Another lawsuit for OPM, Ashley Madison's government customers and more
News and notes from around the federal IT community.
Former fed files OPM lawsuit
The Office of Personnel Management is facing another lawsuit over the massive breaches of personal information that affected 21.5 million individuals.
A class action lawsuit filed August 14 targets OPM and KeyPoint Government Solutions -- the contractor at the center of the breaches -- for allegedly demonstrating patterns of neglect that allowed the breaches to occur.
"The combination of KeyPoint's cyber security weaknesses and the OPM's cyber security failures caused the massive scope of the OPM Breach," the suit claimed. "Defendants' conduct violated the Privacy Act of 1974, the Administrative Procedure Act, and constitutes negligence."
The plaintiff, Edward Krippendorf, worked for the Defense Department between 1997 and 2012, both as a contractor and a federal employee. Krippendorf said he has already received notification that his information was compromised in the first breach, and he further notes that he held a federal security clearance, meaning more of his information was likely exposed in the second breach.
The class named in the suit includes "current, former, and prospective employees and contractors of the U.S. government, as well as family members or other contacts of federal applicants, including spouses and co-habitants, who never applied for a position with the U.S, government, but that nonetheless had their personally identifying information and records compromised."
The suit requested compensatory damages, as well as "adequate" credit monitoring and the reissue of sensitive documents including new Social Security numbers and passports.
Krippendorf's suit follows two other suits over the breach.
In June, the American Federation of Government Employees filed a lawsuit against OPM, then-Director Katherine Archuleta and CIO Donna Seymour. In July, the National Treasury Employees Union filed a suit against Archuleta alone.
Thousands of Ashley Madison accounts used government e-mail addresses
The hackers who in July said they broke into the online hookup site Ashley Madison and stole personal information on millions of users have posted that data to the dark web. The data dump includes thousands of account records from .gov and .mil addresses, according to reports.
The group that took credit for the hack published 35GB of data on Aug. 18. The millions of files released include a variety of account details, personally identifiable information and financial data. According to a report in CSO, among the accounts are 15,019 that used using either a .mil or .gov email address. Additionally, other records in the dump showed that users created their Ashley Madison profile using a work-related email address. A breakout of the hacked .mil and .gov information, provided to CSO by an online source, was posted to Pastebin.

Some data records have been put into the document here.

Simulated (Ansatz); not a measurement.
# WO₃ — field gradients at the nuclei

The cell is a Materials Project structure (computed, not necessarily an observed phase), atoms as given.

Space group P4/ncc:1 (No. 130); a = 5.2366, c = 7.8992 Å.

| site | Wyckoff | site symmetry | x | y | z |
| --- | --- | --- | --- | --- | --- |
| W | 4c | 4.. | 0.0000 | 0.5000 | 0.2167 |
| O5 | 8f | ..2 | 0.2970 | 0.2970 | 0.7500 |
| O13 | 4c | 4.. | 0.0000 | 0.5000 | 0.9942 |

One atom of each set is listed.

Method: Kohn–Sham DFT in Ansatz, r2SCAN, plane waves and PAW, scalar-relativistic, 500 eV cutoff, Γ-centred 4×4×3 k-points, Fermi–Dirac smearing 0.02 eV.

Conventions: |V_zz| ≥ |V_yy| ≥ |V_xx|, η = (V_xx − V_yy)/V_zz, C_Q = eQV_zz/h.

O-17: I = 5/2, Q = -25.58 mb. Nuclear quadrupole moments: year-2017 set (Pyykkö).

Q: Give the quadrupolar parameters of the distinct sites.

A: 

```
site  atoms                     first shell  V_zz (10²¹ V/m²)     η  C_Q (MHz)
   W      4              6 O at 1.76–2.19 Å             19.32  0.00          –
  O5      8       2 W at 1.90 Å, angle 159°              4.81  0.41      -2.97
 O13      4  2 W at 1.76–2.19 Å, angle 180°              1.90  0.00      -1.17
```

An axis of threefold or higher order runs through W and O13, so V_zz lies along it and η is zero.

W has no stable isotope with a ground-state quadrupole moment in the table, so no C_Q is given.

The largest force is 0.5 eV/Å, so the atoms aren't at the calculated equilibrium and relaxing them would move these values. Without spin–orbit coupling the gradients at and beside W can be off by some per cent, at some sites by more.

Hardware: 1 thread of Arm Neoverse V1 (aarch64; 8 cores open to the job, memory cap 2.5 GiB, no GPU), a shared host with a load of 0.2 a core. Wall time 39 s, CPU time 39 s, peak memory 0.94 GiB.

Numerous news reports following the disclosure of the hack in July pointed out that the Ashley Madison site did not verify email addresses, so users could use bogus addresses to sign up.
NIH invests in big-data tool building
The National Institutes of Health has awarded several grants for development of software tools to handle data compression, data visualization, data provenance and data wrangling, GCN reports. NIH is dividing a total of $6.5 million among 15 winning recipient programs in this fiscal year.
Feds can now respond to Yelp reviews
Federal agencies should brace themselves for some serious citizen feedback.
An Aug. 18 blog post from Yelp, the popular customer-satisfaction rating and recommendation platform that is best known for restaurant reviews, touted the recently negotiated terms of service agreement that allows federal agencies to "claim their Yelp pages, read and respond to reviews, and incorporate that feedback into service improvements."
Yelp said federal agencies can now listen and respond to customer comments on existing Yelp review pages on everything from individual Transportation Security Administration airport checkpoints to national parks, harnessing customer feedback data to drive improvements in citizen services.
The agreement expands on one Yelp established in January with the General Services Administration for the Department of Transportation's National Highway Traffic Safety Administration, which uses Yelp's API for the SaferRide mobile app.